After the Hellenizing School, there were many important translators and translations into Armenian. Perhaps most notable among them was the brilliant Grigor Magistros, a scholar, military leader, and administrator born in 990 AD whose descendants and relatives included several Catholicoi. Magistros exemplifies the idea of translation we have been discussing, because his most famous work was written after a bet with Manazi, an Arab theologian who insisted the Quran was more beautiful than the Bible because it was written in verse. In response, Magistros produced the Magnalia Dei, a “Biblical History in Epic Verse,” itself translated into English by Dr. Abraham Terian. By rendering the Bible into verse, Magistros translated not just words and ideas, but made the Bible intelligible as a beautiful cultural product resonant with the worldview of an Islamic scholar. This exemplifies the broad and powerful notion of translation under discussion today.
By the nineteenth century, the krapar, the “Classical Armenian” of the early translators, had fallen out of daily use. Several centuries prior a “Middle Armenian” had already emerged. Yet krapar continued to be used alongside the more vernacular Armenians. In the nineteenth century, a debate raged about the use of ashkharapar, the “modern” language in one of dialectical variants. Many felt that the true literary language was krapar. With the founding of schools separate from the monasteries, intellectuals argued about curriculum. In newspapers and through the publication of books like Khatchatur Abovian’s The Wounds of Armenia, considered the first novel in Armenian and the first written in “modern” (in this case “Eastern”) Armenian, slowly the modern ashkharapar took shape. Works in French, English, and other European literary languages were translated into the modern dialects. For instance, the Mkitarist congregation in Vienna published Hovhannes Masehyan’s translations of Shakespeare into Armenian.

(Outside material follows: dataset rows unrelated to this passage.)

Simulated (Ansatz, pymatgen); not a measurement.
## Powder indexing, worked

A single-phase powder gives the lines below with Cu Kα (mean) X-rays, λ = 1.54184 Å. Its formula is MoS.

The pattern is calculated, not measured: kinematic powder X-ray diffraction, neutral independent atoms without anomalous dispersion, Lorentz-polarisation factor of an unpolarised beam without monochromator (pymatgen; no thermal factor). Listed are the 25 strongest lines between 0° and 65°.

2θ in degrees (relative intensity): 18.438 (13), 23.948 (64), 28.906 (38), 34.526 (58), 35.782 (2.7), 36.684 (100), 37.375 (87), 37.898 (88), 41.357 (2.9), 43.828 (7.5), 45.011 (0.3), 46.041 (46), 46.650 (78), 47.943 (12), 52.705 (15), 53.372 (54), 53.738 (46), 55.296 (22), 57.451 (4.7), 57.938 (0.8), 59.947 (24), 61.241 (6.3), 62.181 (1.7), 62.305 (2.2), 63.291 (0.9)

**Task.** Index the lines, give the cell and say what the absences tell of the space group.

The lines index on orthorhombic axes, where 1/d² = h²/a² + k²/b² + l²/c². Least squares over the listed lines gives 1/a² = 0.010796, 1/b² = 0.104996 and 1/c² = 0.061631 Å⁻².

Today, the question of translation for Armenians revolves less around the translation of other works into Armenian, but rather the translation of Armenian texts into the languages of the countries and societies where Armenians live in Diaspora. Most notably, there has been a flurry of translation of Armenian classics into English. While there is certainly something to be said for reading beautiful Armenian literature in the original language, contemporary translators like Jennifer Manoukian, a PhD Student at UCLA, help make that beautiful literature accessible to a larger audience. Not only Armenians who might not read Armenian, but non-Armenians can appreciate the brilliance of a writer like Zabel Esayan, who wrote about Istanbul before the Genocide, as well as about the Adana Massacres. You can read her books at the Zohrab Information Center—both in the original Armenian, or in the striking translation of Manoukian and others.